Re: VGA PCI IO port reservations

From: Richard B. Johnson (root@chaos.analogic.com)
Date: Fri Nov 17 2000 - 15:27:28 EST


On Fri, 17 Nov 2000, Russell King wrote:

> Richard B. Johnson writes:
> > It's Intel assembly on Intel machines. It's a hell of a lot more
> > readable than AT&T assembly. This stuff has to be set up before you
> > have any resources necessary to execute the output of a 'C' compiler,
> > so, if you are looking for 'C' syntax, you are out of luck.
>
> Hello Dick!
>
> Come in!
>
> I don't care about what style of assembly it is. Believe it or not,
> this may come as a dramatic revelation to you, but not every single
> person on this planet knows X86 assembler of any form.
>
> I am one of the lucky people who doesn't have his brain crambed full
> of the intracies of such a language. Instead I have my brain full of
> ARM assembler instead, which is a hell of a lot more readable than
> X86 assembler.
>
> Therefore, you quoting bits of X86 assembler to me is meaningless.
>
> -EAGAIN (try again)

Okay. I'll bite (byte). The last port available is 0xffff. It's an
odd number, so start at 0xfffe because all the PCI port bases start
at even numbers (actually long words).

Then, you read the port as a WORD (16 bits). If nothing responds,
you get the value of 0xffff. If somebody is responding, you will
read something if it's enabled for writes by devices (reads by the CPU).

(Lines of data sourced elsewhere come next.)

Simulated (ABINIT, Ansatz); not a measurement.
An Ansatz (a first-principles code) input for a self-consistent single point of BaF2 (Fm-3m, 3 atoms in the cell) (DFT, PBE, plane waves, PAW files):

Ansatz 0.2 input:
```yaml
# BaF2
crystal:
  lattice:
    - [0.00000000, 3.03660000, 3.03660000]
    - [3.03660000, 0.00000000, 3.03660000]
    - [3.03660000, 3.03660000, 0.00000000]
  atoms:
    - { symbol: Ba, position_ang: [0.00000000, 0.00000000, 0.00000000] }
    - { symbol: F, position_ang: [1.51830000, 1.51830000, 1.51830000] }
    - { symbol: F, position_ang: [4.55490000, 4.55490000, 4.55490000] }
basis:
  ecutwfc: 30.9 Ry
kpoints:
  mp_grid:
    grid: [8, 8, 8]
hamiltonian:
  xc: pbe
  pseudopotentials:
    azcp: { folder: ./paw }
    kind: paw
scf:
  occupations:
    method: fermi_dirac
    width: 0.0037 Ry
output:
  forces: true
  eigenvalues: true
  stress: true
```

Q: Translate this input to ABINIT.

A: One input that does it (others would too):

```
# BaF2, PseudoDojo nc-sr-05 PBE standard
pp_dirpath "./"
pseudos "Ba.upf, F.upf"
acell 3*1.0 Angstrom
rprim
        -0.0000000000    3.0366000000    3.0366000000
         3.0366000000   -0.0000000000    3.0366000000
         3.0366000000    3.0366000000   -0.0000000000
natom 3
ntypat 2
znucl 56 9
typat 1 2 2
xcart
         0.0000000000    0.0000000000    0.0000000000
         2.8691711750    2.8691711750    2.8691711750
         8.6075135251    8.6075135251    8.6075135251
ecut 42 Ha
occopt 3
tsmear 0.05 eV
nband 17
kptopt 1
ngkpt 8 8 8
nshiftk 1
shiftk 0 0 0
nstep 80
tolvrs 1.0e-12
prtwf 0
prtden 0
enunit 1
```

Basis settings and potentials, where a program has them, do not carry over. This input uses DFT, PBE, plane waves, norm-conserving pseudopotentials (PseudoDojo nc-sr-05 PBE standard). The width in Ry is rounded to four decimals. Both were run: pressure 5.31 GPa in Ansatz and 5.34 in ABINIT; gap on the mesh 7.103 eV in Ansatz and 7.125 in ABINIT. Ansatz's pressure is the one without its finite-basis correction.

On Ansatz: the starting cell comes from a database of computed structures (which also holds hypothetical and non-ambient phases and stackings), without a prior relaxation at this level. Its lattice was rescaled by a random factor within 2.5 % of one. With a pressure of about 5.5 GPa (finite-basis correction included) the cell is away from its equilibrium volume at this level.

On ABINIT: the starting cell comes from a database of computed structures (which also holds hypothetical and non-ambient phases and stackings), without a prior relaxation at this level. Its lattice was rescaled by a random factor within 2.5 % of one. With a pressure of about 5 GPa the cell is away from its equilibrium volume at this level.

You keep decrementing the port number by 2 until either somebody responds
or you get to 0x1000. The lowest port number, without anybody reponding
is the first port you can allocate. However, the allocation has to
be a correct PCI allocation, i.e., if somebody wants 16 bytes, you
must allocate on a 16-byte boundary, potentially wasting 15 bytes
of address space.

The first aliased addresses will usually start to appear below 0x8000.
This typically gives you almost 32k of I/O space to allocate.

Since PCI devices can come alive in just about any state, before
you actually do the snoop, your code should disable I/O for all
PCI devices found except the first bridge. You do this by reading
the second longword for each device, anding off the lowest 3 bits,
then writing it back. (Command/Status register). The low word is
the command register. The high word is the status register. Since
any bits set in the status register, will be written back (this
is how the bits get reset), you automatically reset any errors the
device may have accumulated upon startup.

If you have a PCI to ISA bridge (like PIIX4) , you have to enable
it even though ISA bridge decodes are full 32-bit decodes. This is
because the board itself will not do a 32-bit decode and can result in
aliases.

Cheers,
Dick Johnson

Penguin : Linux version 2.4.0 on an i686 machine (799.54 BogoMips).

"Memory is like gasoline. You use it up when you are running. Of
course you get it all back when you reboot..."; Actual explanation
obtained from the Micro$oft help desk.